So people ask: Did we win? Not really. What we've won is hard knowledge that cost us dearly. And what we've lost -- well, that will cost us even more.

We know now that there never was a "war on terrorism." The Bush administration used that term to rally the country at a terrible time, but it was badly misleading. It misdiagnosed the nature of the struggle.

This was not a conventional war like World War II where victory could be won by bullets. At the broader level, it was a battle of ideas that would take decades to play out. At the narrow level, it should have been a very specific effort to crush the jihadi network that had attacked us -- al-Qaida.

Yet in 2001, we were accustomed to fighting states and didn't know how to confront an enemy that was stateless. And so we went to war against states. Let me be clear. I believe we had no choice but to declare war on the Afghan Taliban that was host to bin Laden. However, we were smart enough, initially, to rely on local Afghan ground forces to do the fighting, helped by our air strikes and commandos. After that, the Bush administration's grandiose approach to war against terrorism did us in.
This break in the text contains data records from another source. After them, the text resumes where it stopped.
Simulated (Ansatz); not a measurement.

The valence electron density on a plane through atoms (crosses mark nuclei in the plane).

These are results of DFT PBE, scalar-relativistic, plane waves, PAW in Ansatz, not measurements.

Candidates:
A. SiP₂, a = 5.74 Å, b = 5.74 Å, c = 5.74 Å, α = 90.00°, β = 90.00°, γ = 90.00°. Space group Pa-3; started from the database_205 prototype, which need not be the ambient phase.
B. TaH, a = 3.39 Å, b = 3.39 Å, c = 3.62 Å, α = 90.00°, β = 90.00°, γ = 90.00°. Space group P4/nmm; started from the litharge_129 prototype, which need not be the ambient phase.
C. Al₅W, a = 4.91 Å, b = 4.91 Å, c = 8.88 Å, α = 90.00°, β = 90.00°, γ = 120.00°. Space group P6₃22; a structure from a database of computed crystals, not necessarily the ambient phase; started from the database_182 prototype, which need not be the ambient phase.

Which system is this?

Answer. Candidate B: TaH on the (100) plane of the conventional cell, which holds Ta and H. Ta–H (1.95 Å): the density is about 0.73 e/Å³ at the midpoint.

Instead of cleaning up the al-Qaida network in Afghanistan and Pakistan, Bush rushed to war in Iraq. Our shift in focus permitted al-Qaida to flourish in Pakistan and ignored the return of Taliban networks to Afghanistan.

Meantime, the gross mishandling of postwar Iraq helped create an al-Qaida monster in that country, where there hadn't been one. It also inspired jihadis elsewhere.

And here's the biggest irony: We invaded Iraq because the Bush team convinced itself, despite much evidence to the contrary, that Iraq was home to al-Qaida -- along with a nuclear program. Yet it was wealthy Saudis who financed al-Qaida and other jihadis. And, after 2001, nuclear-armed Pakistan became home base for al-Qaida and its allies. But we didn't sufficiently confront these two allies, focusing instead on Iraq.

Gradually we learned these bitter lessons over the last decade, at a huge cost in lost U.S., Iraqi and Afghan lives. We developed new strategies. We learned how to coordinate intelligence-gathering, make use of new technology and follow the terrorist money trail. That prevented attacks and broke up networks.

After al-Qaida launched attacks on Saudi soil, the Saudi government smashed its local operations and began better intelligence cooperation with Washington, although private Saudi and Gulf money still flows to terrorist coffers.

Jihadi attacks on Pakistani army and government sites finally persuaded Pakistan's government to crack down on some militants, but its cooperation with us is still halfhearted. Otherwise, how could bin Laden have lived in Abbottabad for five years?

What we now know is that the effort to disrupt, dismantle and deter jihadi groups from attacking us must continue for a long time. Al-Qaida may be on the ropes, but it has spawned many affiliates that want to hit us and Europe.

And so, the war against terrorist networks will continue -- with far more precision and focus. Our struggle to balance security needs and civil rights will be ongoing. Yet the cost of our learning curve must be measured in more than dollars, or even lost lives. Our reputation abroad has been sullied. Our faltering economy has created more fears about the future than did the 9/1 1 killers, and political zealots stoke those fears.

The fissures within our society have grown so great, we can't even pay tribute to the 9/1 1 fallen without bitter arguments over religion and patriotism. An event that once united the country can't reunite us 10 years after, at a time when we need unity to confront deep economic problems.

Bin Laden couldn't defeat us, and we've learned how to deal with the jihadi danger. But 10 years on, we're in danger of defeating ourselves.